Some choice ones are:
"Editors like to see accuracy. If you write Ayres Rock and the Editor knows it's really Ayers Rock, or you write Nicholas Steno and the Editor knows it should be Nicolaus Steno, or you say that Charles Darwin was an eighteenth century mathematician and the Editor knows that both those facts are wrong - he will be wary of everything else in your article. Check every name, date, and other fact in your final version."
Accuracy has certainly been a distant last on most creationist articles. It's nice to know that the editor is set up as the final abitor of the accuracy of facts.
"Editors like to see logic. Present the points in your article in a logical sequence. And make sure the final paragraphs are built on all that has gone before."
Now logic and creationism is a wonderful oxymoron.
"Editors like articles that suit their publication's purpose. You wouldn't send motoring articles to a cooking magazine, or real estate articles to a computer magazine. So make sure the articles you send to Creation magazine are about creation-related issues."
ie: if it supports our dogma, we'll print it.

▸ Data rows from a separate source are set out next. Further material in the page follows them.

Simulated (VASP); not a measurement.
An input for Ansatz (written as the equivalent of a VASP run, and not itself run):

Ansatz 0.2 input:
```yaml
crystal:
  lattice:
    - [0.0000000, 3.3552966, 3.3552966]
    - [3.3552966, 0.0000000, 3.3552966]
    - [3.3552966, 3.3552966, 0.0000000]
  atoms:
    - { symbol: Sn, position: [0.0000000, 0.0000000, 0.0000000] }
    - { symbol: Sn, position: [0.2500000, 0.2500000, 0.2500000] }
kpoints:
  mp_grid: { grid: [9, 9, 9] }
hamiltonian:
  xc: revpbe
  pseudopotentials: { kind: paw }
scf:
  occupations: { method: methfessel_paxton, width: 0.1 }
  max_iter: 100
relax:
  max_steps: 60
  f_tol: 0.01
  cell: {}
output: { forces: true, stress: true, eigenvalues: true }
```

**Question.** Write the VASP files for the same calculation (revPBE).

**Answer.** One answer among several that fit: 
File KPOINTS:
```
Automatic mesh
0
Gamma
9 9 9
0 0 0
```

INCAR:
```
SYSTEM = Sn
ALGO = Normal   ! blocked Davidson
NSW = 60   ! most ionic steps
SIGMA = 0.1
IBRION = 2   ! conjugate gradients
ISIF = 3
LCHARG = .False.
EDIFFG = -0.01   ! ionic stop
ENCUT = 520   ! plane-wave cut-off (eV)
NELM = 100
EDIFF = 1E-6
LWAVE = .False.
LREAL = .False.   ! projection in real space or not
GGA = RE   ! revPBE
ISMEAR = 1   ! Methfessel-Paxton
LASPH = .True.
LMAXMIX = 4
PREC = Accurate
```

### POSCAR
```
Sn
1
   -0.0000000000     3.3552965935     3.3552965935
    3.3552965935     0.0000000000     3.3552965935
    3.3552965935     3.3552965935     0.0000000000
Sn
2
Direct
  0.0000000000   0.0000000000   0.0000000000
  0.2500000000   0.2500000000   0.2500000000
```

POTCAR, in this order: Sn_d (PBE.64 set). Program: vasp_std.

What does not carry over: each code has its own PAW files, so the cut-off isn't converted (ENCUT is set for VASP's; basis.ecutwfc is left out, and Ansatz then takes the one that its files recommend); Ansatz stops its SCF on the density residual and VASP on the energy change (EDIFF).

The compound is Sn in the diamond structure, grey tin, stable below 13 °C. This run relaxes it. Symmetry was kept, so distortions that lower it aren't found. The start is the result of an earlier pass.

"Editors like to see facts that can be backed up - not speculation. If your article has to come to a speculative conclusion based on a lot of facts you' ve given, with references - that's fine. But don't build speculations into a conclusion. The most interesting articles usually contain anecdotes, quotes, and lots of facts."
I'm still waiting to read a single creationist article that has any "facts" backed up. I think I'll be waiting a very long time.